1

Below is the T-SQL code attached. I tried to convert it to pyspark using window functions which is also attached.

case 
           when eventaction = 'IN' and lead(eventaction,1) over (PARTITION BY barcode order by barcode,eventdate,transactionid) in('IN','OUT') 
                then                   lead(eventaction,1) over (PARTITION BY barcode order by barcode,eventdate,transactionid) 
           else ''
      end as next_action

Pyspark code giving error using window function lead

Tgt_df = Tgt_df.withColumn((('Lead', lead('eventaction').over(Window.partitionBy("barcode").orderBy("barcode","transactionid", "eventdate")) == 'IN' )|
                    ('1', lead('eventaction').over(Window.partitionBy("barcode").orderBy("barcode","transactionid", "eventdate")) == 'OUT')
                     , (lead('eventaction').over(Window.partitionBy("barcode").orderBy("barcode","transactionid", "eventdate"))).otherwise('').alias("next_action")))

But it's not working. What to do!?

Katelyn Raphael
  • 253
  • 2
  • 4
  • 16

1 Answers1

0

The withColumn method should be used as df.withColumn('name_of_col', value_of_column), that's why you have an error.

From your T-SQL requests, the corresponding pyspark code should be :

import pyspark.sql.functions as F
from pyspark.sql.window import Window

w = Window.partitionBy("barcode").orderBy("barcode","transactionid", "eventdate")

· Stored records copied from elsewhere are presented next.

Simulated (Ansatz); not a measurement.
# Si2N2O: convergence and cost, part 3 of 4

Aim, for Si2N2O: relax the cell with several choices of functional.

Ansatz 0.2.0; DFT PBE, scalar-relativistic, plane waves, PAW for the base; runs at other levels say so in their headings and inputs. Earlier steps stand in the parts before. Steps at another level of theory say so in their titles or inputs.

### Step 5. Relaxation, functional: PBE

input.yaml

Tgt_df = Tgt_df.withColumn('next_action',
                           F.when((F.col('event_action')=='IN')&(F.lead('event_action', 1).over(w).isin(['IN', 'OUT'])),
                                  F.lead('event_action', 1).over(w)
                                  ).otherwise('')
                           )
Xavier Canton
  • 216
  • 2
  • 6